Obama fans need to get a grip on satire
I don't think he's a messenger from God, though. And that's at least one reason I don't line up with those now carrying on over a New Yorker cover like some fundamentalist Muslims did after a Danish newspaper carried cartoons that in their view made light of the Prophet Mohammed, sacrilegiously holding him up to ridicule in front of the world.
The angered crowd in this country seems likewise to think Obama is off limits, that he is too high up there to have to endure the slings and arrows of satire, although one thing I can say for them is that unlike the extreme Muslim protesters, they have not killed anyone yet, or threatened to, or quite demanded censorship.
Mostly what they have done is make bad, overly sensitive arguments. Glance at the cover of this pointedly liberal, highly sophisticated magazine that's always devoted itself at least partly to humor it has the best cartoons to be found anywhere and you'll note that it's really not trashing Obama at all.
The opposite is true the magazine is taking a shot at the people who have ginned up nonsensical claptrap about the Democratic presidential candidate. You see, ladies and gentlemen now chafing over this thing, that's the way satire often works. It takes what its creators consider a stupidity or iniquity of some sort and puts it center stage, perhaps exaggerating it, so that the rest of us can catch onto its true nature, or maybe just have a hearty laugh at what we already recognize as doltish.
My suspicion is that New Yorker readers aren't likely to be terribly confused, but maybe the fear is that some witless, lunatic-fringe sort will pass a newsstand someplace, note the cover out of the corner of his eye, and then rush home, screaming to his wife, "Martha, Martha, it's true Obama is an Islamic-fascist al-Qaida member, and his wife is a home-grown gun hand, and I now know this for a fact because, guess what? I saw a drawing on the cover of a magazine!"

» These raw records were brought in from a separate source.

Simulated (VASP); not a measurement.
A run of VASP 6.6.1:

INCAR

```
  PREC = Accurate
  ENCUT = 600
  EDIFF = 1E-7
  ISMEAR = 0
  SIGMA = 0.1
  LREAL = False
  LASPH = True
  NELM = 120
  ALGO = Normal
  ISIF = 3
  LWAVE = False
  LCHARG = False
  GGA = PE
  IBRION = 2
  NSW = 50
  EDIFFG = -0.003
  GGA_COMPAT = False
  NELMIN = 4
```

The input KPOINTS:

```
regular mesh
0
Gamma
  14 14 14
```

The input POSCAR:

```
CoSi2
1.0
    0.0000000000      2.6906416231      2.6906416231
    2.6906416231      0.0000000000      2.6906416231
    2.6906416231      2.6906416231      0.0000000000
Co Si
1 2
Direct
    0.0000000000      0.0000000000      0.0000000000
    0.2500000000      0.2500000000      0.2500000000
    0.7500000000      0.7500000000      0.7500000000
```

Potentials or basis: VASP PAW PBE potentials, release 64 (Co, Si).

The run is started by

Excuse me if I somehow doubt this will occur with significant frequency or that the handwringing derives from much other than a sense of his devout followers that any portrayal of Obama ought somehow to trace a halo around his head. I say this without insisting that everything that passes itself off as satire is just great. Satirically intended messages can be tasteless, obscene, ill-informed, illogical, mean, propagandistic, humorless and worse.